We’ve put together some key tips for your business to reduce its tax bill over the coming 12 months.

Claim on all expenses

Some expenses can be deducted from your tax bill, though these expenses must be incurred wholly and exclusively for the purposes of the business. Allowable expenses include costs related to the business premises, like rent, maintenance and repair. Other expenses include business-related travel, office equipment, business insurance and staff costs.

Whilst you may already be claiming for some, it’s worth refamiliarising yourself with the expenses that the government class as “allowable”, as they can be updated for a new tax year. You may find you’re missing out on tax relief on some of your regular business costs.

Take advantage of allowances

There are a number of allowances that can be claimed for your business, one of the main ones being capital allowance. This allows you to receive tax relief when you buy assets to use as part of your business, such as business vehicles and equipment.

On top of that, because directors of limited companies own shares in the company, they can be paid a set amount of dividends tax-free. This means that they aren’t affected by National Insurance contribution deductions. Despite the dividend allowance reducing from £5,000 to £2,000, it remains a great way to help reduce your tax bill.

Directors can also take a salary which is free from income tax if it is below the threshold of £11,850 – known as your Personal Allowance. Between £11,851 and £46,350 you’ll be taxed at 20%, up to £150,000 is taxed at 40%, and a salary more than this will be taxed at 45%.

Register for a VAT scheme

If your business earns more than £85,000 in a 12-month period, you will need to register for Value Added Tax (VAT). There are a few different VAT schemes available which could make you stay more tax efficient, including the Flat Rate VAT scheme if your taxable turnover is under £150,000 per year. We’ve provided detail around this and the other VAT schemes available in a recent blog post which you can read here.

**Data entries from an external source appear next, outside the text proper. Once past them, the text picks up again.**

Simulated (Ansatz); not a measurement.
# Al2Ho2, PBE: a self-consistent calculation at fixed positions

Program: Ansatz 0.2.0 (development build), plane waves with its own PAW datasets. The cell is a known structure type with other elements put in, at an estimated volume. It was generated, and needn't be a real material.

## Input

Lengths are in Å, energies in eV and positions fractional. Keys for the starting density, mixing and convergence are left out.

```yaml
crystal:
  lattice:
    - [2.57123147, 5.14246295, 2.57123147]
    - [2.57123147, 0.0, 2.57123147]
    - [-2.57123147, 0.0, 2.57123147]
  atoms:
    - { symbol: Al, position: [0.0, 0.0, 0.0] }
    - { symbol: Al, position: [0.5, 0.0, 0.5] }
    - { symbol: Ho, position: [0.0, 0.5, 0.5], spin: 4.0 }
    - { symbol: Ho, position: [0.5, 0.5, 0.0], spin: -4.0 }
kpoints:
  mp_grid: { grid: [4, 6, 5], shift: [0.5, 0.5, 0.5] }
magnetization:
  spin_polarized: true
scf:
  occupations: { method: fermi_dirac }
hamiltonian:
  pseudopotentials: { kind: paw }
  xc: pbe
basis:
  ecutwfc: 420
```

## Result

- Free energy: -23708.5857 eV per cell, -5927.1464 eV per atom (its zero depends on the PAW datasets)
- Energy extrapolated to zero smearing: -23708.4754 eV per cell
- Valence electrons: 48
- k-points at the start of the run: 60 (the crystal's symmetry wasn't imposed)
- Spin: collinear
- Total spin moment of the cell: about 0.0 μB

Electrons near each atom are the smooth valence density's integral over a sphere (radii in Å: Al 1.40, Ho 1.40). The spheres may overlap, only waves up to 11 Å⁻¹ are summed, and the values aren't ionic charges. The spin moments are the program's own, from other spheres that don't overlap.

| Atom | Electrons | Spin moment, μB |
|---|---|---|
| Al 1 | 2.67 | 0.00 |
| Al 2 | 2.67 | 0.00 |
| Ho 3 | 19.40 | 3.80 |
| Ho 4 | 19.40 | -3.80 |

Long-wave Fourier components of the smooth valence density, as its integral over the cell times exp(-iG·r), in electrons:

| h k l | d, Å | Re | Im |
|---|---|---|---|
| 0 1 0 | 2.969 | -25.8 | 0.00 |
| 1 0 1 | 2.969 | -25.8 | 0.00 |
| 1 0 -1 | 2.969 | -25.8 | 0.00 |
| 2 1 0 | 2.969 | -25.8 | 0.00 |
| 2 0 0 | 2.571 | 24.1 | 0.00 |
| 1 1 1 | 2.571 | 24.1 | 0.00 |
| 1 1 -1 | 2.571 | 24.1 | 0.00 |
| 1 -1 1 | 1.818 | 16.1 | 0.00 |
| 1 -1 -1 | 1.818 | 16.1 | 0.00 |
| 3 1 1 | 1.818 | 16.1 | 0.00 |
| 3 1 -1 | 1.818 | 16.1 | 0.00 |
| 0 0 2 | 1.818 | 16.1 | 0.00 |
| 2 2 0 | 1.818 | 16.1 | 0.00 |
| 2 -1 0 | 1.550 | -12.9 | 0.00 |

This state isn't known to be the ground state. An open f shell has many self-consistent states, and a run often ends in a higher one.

Make sure you’re paying the right amount of tax

The easiest way you can stay tax efficient is by making sure that your business is paying the correct amount of tax. Your taxes should be kept on top of, not just in time for the Self Assessment tax return deadline, but throughout the year.

Nabarro Poole believe in helping our clients all year round. As small business owners, we understand the importance of tax efficiency. Contact us to learn more – we’d be happy to explore where your current accountancy practices could benefit from a boost.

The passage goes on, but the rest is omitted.